Uncertainty. How do we live with it? Human beings don’t like not knowing what comes next. We look for explanations and predictions. We are drawn to people and stories that profess to tell us what will happen—but no one can predict the future.

However, you can make good decisions if you focus on the right things. Since this article is specifically about money, let’s review what you do and don’t control in that area.

What do you not control? Here are just a few: markets, the economy, politics, inflation, government policy. These take up the majority of the headlines so it’s easy to get stuck focusing on them.

I’ve been hearing a lot of worry, angst, and even panic in the past couple of months from clients and friends. They tell me they feel like they need to do something. However, while it’s true that activity can relieve anxiety, it needs to be the right action. 

Inaction and Reaction

We’ve all known people who act too quickly when they’re stressed, and make terrible choices based on a feeling of the moment. Others procrastinate or fall victim to paralysis by analysis, afraid to make any decision as in the following example.

Steven was only 40 years old when he pulled all his retirement money out of the market.  Because this happened before the crash of 2008, over the next several months he felt he had made a smart move. However, since then, he’s been waiting for the perfect time to reinvest back into the market. He’s still waiting. Had he not sold in a panic but rode through the big downturn and the subsequent recovery, his account could easily be twice as big by now – or even higher.

The Right Action

Relieve stress by doing something you can control. Even a small step can make a world of difference in your emotions and outlook, as in this example.

Simone called me in early December of 2008. “Tell me again why I’m not supposed to sell?” she asked. We reviewed her long-term goals, and the fact that she had at least 20 years before she was going to retire. We talked about market cycles and research findings that show the single greatest determinant of how much money people have in their 401(k) when they retire is not which funds they choose or how the markets perform, it’s how much they put in. She felt better, but since she wanted to do something, she increased her contribution level to her 401(k), which not only helped her future self, she felt better, too.

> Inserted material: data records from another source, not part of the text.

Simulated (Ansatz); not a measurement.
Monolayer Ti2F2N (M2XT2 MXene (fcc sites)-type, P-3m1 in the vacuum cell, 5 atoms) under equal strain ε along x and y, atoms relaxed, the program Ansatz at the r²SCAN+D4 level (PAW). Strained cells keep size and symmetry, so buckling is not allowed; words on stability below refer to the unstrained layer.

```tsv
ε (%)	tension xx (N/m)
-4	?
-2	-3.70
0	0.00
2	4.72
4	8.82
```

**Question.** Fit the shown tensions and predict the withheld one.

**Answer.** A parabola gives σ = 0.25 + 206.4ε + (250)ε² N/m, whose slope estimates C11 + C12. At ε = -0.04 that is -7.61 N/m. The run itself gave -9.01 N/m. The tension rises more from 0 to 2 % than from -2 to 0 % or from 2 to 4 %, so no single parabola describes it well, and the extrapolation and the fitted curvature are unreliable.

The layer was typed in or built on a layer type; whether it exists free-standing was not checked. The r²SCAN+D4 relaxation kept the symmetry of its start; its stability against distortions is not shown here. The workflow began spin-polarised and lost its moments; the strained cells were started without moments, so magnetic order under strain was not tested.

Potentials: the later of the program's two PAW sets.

Mathematician, John Allen Paulos, wrote “Uncertainty is the only certainty there is, and knowing how to live with insecurity is the only security.” With these wise words in mind, here are three steps you can implement today to help you plan for the future.

Get the Big Picture

  • Take a deep breath. Remind yourself that crises come and go. Don’t make impulsive decisions based on today’s feelings.
  • Reduce distractions. Stop constantly reading the headlines, checking the stock market and visiting social media.
  • Write down your long-term goals. What do you want in life, and why?

Make a Plan

  • Take the unknown into account. While no one likes to think about what could go wrong (illness, layoffs, divorce, death), if you put measures into place now, the inevitable emotional trauma does not have to be compounded by financial hardship for you and your loved ones.
  • Get real about your situation today. Identify where you could scale back spending. Separate essentials from discretionary items, so you know which levers to pull in a crisis.

Act!

  • Do something that directly supports your long-term goals. A positive step feels good and restores a sense of control over your life.
  • Plan for future uncertainty. Create an emergency fund account. Make an appointment to update your will and powers of attorney. Double-check the beneficiary designations on your life insurance and IRAs/401(k)’s.

My clients often say to me “I want to make smart financial decisions.” Luckily, information and strategies are available. Start by embracing uncertainty to help you formulate a plan that not only feels good now, but also empowers your future self to have more options.